Officer Penna Back In The Saddle For Police Bicycle Patrol
As part of its community policing program, the police department has resumed its warm-weather bicycle patrols, with Officer Leonard Penna monitoring central sections of town while traveling on a mountain bike.
It is the seventh season that Officer Penna has handled his police patrol duties from the saddle of a specialized police bicycle.
Officer Penna, 38, joined the police department in December 2002. He served as the department’s school resource officer at Newtown Middle School for many years, before recently transferring to the agency’s patrol unit.
Police Administrative Sergeant Aaron Bahamonde said that the bicycle patrol will continue into the month of October.
Officer Penna said that using a bicycle allows police to quietly and unobtrusively patrol in areas where there are many pedestrians, such as the town center, Fairfield Hills, Dickinson Park, and various parking lots. Church Hill Road, Queen Street, Main Street, and South Main Street are among the patrol areas.
A specialized tread pattern on the bicycle’s tires allows it to be effectively used on pavement, as well as in wooded areas.
The bicycle patrol is especially effective for police mobility at events such as the Labor Day Parade, at which thousands of pedestrians gather, Officer Penna said.
Also, use of a bicycle allows police to effectively patrol areas such as the relatively isolated Fairfield Hills trail network, he said.
Sitting on the bike’s saddle or standing up on the bike’s pedals provides a police bicyclist with a high vantage point from which he can look down into motor vehicles to detect any illicit activity, Officer Penna said. Also, bicycles are quiet, allowing police to approach any suspicious activity with little notice, he said.
The bicycle is equipped with running lights, emergency lights, a siren, a first aid kit, and a police ticket book. Officer Penna carries a police sidearm and a portable two-way police radio. He wears a protective helmet and sunglasses.
His police bicyclist uniform bears the word “POLICE” in large white letters on the back of his black shirt for visibility by pedestrians and motorists.

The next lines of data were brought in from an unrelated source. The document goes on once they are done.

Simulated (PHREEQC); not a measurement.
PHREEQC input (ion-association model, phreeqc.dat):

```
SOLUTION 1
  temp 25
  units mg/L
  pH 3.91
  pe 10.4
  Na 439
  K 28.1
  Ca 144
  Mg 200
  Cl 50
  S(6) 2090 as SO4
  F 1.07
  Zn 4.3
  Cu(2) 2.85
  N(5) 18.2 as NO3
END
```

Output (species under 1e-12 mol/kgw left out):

Officer Penna is expected to spend about one-third of his work time patrolling on the bicycle. He otherwise will patrol in a marked police vehicle such as a sedan or a SUV.
A prime advantage of bicycle patrol work is that the bike allows police to monitor activity in relatively tight spaces which are inaccessible to conventional police patrol vehicles, Officer Penna said.
“It’s all about presence,” he added.